I'm currently attempting to connect some form of output from a CUDA program to a GL_TEXTURE_2D
for use in rendering. I'm not that worried about the output type from CUDA (whether it'd be an array or surface, I can adapt the program to that).
So the question is, how would I do that? (my current code copies the output array to system memory, and uploads it to the GPU again with GL.TexImage2D
, which is obviously highly inefficient - when I disable those two pieces of code, it goes from approximately 300 kernel executions per second to a whopping 400)
I already have a little bit of test code, to at least bind a GL texture to CUDA, but I'm not even able to get the device pointer from it...

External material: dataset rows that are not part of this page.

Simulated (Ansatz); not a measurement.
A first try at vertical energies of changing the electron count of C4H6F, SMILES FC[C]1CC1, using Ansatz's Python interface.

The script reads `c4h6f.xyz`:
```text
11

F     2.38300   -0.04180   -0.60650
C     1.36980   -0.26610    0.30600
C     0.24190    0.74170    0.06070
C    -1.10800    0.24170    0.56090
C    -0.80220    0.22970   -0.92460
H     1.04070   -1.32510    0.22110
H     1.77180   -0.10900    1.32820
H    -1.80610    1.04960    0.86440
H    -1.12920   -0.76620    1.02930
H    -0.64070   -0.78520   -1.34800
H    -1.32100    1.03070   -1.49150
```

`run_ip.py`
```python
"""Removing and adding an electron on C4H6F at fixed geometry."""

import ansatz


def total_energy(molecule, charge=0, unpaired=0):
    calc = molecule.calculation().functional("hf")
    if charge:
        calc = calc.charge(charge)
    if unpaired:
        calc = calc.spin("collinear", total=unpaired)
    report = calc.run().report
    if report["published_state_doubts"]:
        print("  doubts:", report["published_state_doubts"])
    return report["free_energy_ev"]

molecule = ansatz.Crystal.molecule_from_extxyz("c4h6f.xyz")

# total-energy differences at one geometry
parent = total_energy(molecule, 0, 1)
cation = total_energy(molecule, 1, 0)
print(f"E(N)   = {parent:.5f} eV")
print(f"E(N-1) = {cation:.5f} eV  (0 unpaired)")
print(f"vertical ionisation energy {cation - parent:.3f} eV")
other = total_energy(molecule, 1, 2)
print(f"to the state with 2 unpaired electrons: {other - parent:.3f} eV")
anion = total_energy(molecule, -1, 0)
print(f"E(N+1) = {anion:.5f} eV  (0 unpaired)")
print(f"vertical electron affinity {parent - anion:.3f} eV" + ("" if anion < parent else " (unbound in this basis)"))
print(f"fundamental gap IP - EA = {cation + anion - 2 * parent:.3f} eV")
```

ctx = CudaContext.CreateOpenGLContext(CudaContext.GetMaxGflopsDeviceId(), CUCtxFlags.SchedAuto);
uint textureID = (uint)GL.GenTexture(); //create a texture in GL
GL.TexParameter(TextureTarget.Texture2D, TextureParameterName.TextureMinFilter, (int)TextureMinFilter.Linear);
GL.TexParameter(TextureTarget.Texture2D, TextureParameterName.TextureMagFilter, (int)TextureMagFilter.Linear);
GL.TexImage2D(TextureTarget.Texture2D, 0, PixelInternalFormat.Rgba, width, height, 0, OpenTK.Graphics.OpenGL.PixelFormat.Rgba, PixelType.UnsignedByte, null); //allocate memory for the texture in GL
CudaOpenGLImageInteropResource resultImage = new CudaOpenGLImageInteropResource(textureID, CUGraphicsRegisterFlags.WriteDiscard, CudaOpenGLImageInteropResource.OpenGLImageTarget.GL_TEXTURE_2D, CUGraphicsMapResourceFlags.WriteDiscard); //using writediscard because the CUDA kernel will only write to this texture
//then, as far as I understood the ManagedCuda example, I have to do the following when I call my kernel
//(done without a CudaGraphicsInteropResourceCollection because I only have one item)
resultImage.Map();
var ptr = resultImage.GetMappedPointer(); //this crashes
kernelSample.Run(ptr); //pass the pointer to the kernel so it knows where to write
resultImage.UnMap();
The following exception is thrown when attempting to get the pointer:
ErrorNotMappedAsPointer: This indicates that a mapped resource is not available for access as a pointer.
What do I need to do to fix this?
And even if this exception can be resolved, how would I solve the other part of my question; that is, how do I work with the acquired pointer in my kernel? Can I use a surface for that? Access it as an arbitrary array (pointer arithmetic)?
Edit: Looking at this example, apparently I don't even need to map the resource every time I call the kernel, and call the render function. But how would this translate to ManangedCUDA?